Many communities in the United States are riddled with vacancies and foreclosed properties. Laura Wolf-Powers at the University of Pennsylvania explored the efforts of community development practitioners in the United States to prevent the recent epidemic of mortgage foreclosures and lessen its devastating effects.  The article, titled “Understanding community development in a ‘theory of action’ framework”, in Planning Theory and Practice proposes that the response of community planners to the foreclosure crisis was based on three distinct and differing theories of action. 

The first, based on the idea that the residents of distressed neighbourhoods suffer from a lack of social capital, reflects the hypothesis that the activation of positive network ties and the reinstatement of desirable social norms are the keys to economic revitalization. The second; people must more actively engage the private sector and embrace market-led regeneration in order to thrive. The third theory rests on the principle that the condition most troublingly absent from struggling neighbourhoods is a concern with equitable outcomes, as well as lack of influence on the mechanisms of policy-making.

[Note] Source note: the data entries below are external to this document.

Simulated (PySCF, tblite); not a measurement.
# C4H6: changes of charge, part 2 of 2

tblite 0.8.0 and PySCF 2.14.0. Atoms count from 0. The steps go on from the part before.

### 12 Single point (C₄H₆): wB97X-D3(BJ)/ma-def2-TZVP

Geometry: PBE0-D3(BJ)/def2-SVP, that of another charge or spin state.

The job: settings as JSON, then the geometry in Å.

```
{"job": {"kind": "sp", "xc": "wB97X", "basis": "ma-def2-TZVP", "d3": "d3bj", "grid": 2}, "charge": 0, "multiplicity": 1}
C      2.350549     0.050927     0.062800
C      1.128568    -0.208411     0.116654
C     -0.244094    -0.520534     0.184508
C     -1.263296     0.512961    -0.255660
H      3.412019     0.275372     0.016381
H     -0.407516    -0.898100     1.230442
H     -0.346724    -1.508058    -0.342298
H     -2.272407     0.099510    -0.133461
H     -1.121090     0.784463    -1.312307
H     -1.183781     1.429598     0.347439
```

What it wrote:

Wolf-Powers proposes that the theories of action motivating neighbourhood regeneration policy were in conflict, and that this conflict constrained practitioners and policy-makers from delivering a greater measure of relief to affected neighbourhoods and households. Wolf-Powers argues that it can be simple for practitioners – and for the funders and government agencies that support them – to rationalise away conflict between competing theories of action in community development. But, she says, this conflict needs to be brought to light and debated. More specifically, recognition of place-based deprivation and disinvestment as products of structural injustice (rather than simply of individual or market failures) is a key step toward finding more effective public policies for combating them.